Jayadeep Jacob 1,2 , Wenzheng Zhang 1,, Houston Warren 1,, Paulo Borges3, Tirthankar Bandyopadhyay3 , Fabio Ramos 1,4
1The University of Sydney, 2Data61, CSIRO, 3Orica, 4NVIDIA , USA
(To be presented) 2026 IEEE International Conference on Robotics and Automation (ICRA 2026), Vienna, Austria
Manipulating clusters of deformable objects presents a substantial challenge with widespread applicability, but requires contact-rich whole-arm interactions. A potential solution must address the limited capacity for realistic model synthesis, high uncertainty in perception, and the lack of efficient spatial abstractions, among others. We propose a novel framework for learning model-free policies integrating two modalities: 3D point clouds and proprioceptive touch indicators, emphasising manipulation with full body contact awareness, going beyond traditional end-effector modes. Our reinforcement learning framework leverages a distributional state representation, aided by kernel mean embeddings, to achieve improved training efficiency and real-time inference. Furthermore, we propose a novel context-agnostic occlusion heuristic to clear deformables from a target region for exposure tasks. We deploy the framework in a power line clearance scenario and observe that the agent generates creative strategies leveraging multiple arm links for de-occlusion. Finally, we perform zero-shot sim-to-real policy transfer, allowing the arm to clear real branches with unknown occlusion patterns, unseen topology, and uncertain dynamics.
Illustrative applications of our framework include: Autonomous clearing of overhanging branches from power lines (middle), our primary focus. Exposing fruits hidden by foliage to an external inspection camera (left), our secondary focus. Restoring camera line-of-sight for back panel inspection in data centers (right).

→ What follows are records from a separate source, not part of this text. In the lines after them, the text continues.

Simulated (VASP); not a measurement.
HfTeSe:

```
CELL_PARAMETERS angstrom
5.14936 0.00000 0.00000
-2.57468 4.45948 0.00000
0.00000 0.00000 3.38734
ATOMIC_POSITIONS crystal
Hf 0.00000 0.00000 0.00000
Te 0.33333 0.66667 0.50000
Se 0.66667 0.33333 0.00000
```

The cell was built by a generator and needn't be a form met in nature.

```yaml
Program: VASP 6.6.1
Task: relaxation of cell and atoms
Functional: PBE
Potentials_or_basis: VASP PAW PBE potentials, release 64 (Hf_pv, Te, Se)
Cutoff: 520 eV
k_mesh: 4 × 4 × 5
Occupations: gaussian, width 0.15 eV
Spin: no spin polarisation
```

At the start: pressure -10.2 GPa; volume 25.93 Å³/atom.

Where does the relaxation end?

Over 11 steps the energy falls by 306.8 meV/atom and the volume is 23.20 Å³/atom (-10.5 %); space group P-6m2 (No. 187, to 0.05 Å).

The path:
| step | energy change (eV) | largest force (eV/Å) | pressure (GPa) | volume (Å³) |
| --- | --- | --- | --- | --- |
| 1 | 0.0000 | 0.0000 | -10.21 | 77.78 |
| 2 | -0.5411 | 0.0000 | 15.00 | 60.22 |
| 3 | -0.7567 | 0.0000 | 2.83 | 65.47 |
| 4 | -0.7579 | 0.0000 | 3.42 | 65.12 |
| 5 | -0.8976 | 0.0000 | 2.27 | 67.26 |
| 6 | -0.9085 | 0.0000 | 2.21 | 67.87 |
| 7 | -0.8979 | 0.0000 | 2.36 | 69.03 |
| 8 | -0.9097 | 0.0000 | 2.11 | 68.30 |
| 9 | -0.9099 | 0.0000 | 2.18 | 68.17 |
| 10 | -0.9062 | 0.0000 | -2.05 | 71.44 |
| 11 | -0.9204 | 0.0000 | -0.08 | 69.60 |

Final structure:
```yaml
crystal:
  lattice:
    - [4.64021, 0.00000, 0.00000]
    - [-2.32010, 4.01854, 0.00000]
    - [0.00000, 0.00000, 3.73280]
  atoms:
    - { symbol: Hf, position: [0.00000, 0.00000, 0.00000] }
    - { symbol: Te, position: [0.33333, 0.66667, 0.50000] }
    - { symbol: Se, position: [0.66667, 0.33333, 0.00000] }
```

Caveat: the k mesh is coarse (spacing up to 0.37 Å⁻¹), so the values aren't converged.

Our simulation environment, featuring a parametric L-system ternary structure mimicking the power line clearance scenario, is shown on the left; followed by sample real-world laboratory settings on the right, where the power line exposure policy is executed on branches of various tree species. On the extreme right is a dedicated simulation setup mimicking the agriculture exposure scenario.
The agent deploys novel strategies to clear the deformable tree branches around the power line using the whole arm.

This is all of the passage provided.